The book of tomorrow that we tried to peep into yesterday is now open with wonderful interesting combination 1-1-11. Having a birthday on January 1 was special to me, no matter that my father tried in vain to cut me down to size by saying that this was nothing special and it is only the Gregorian calendar.
Buddhist families are not tired after Christmas gift giving, so there were birthday presents. In the early years, when my Great-grandmother was alive my presents from the Panadura clan arrived by train. A huge woven reed box with all kinds of traditional goodies from the famed kitchen at Walauwa; a birthday dress from my Poddi — short for Poddi Amma, the small mother and my mother’s sister Irangani Fernando ( now Irnagani Soysa) and books from Honda Amma ( the good aunt , my mother’s cousin) Malini Wijesekera (later to be Malini Ransooriya), then the Vice Principal of my school Sri Sumangala Girls’ School in Panadura.
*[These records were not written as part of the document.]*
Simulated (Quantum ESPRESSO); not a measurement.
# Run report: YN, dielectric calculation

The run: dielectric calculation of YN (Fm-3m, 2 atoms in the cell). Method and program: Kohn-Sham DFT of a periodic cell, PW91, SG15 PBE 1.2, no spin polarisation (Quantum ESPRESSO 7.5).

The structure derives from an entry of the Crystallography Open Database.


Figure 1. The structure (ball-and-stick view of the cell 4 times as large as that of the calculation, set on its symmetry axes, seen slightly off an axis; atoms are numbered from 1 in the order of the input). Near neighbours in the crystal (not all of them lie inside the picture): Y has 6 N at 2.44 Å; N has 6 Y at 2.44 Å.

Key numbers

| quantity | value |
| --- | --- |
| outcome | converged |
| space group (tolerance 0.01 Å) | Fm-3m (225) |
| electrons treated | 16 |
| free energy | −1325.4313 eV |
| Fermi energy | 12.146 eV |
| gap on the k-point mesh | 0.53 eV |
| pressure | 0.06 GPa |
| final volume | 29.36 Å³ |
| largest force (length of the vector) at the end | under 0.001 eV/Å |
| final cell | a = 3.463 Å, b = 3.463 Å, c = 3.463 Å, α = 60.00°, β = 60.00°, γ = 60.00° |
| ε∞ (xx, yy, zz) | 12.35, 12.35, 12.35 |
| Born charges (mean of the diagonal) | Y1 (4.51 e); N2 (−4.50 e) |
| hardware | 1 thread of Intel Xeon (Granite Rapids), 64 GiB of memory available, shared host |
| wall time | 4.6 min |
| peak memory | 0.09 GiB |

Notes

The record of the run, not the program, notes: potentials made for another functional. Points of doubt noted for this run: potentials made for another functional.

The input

Usually by the first, all the birthday cards had arrived and only the ones who remembered last minute would send telegrams. There was excitement when we heard the postman’s bell when he delivered the telegrams and a bigger thrill if it was addressed to you. Today, it’s email, sms, e-greeting card although Tara my granddaughter singing Happy Birthday on Skype was a lovely present for the start of the year.
Then on 31st night we watched the sun go down and the fishermen put out the boats to sea. The twilight deepened gradually and the kerosene oil lamps from the boats became twinkling lights on the horizon – a photo that exists only in my mind now.
The celebrations next day were simple and woven into a family day– Kiribath –rice with coconut milk in the morning, sea baths and a special lunch of my favourite food. Maybe a boat ride on the river, if my father decided to go to our estate across the lotus filled lake. I’d get to wear my new dress and of course there was the joy of curling up on an easy chair on the back verandah to read the new book munching on the goodies from Panadura.
Then and now, first of January is a time when families trek to temples, Kovils and Churches and we seek the blessings of the gods and guidance in the New Year. If my birthday book present was a good read, which was usually the case, I’d refuse to go to temple, pleading that it was my birthday wish.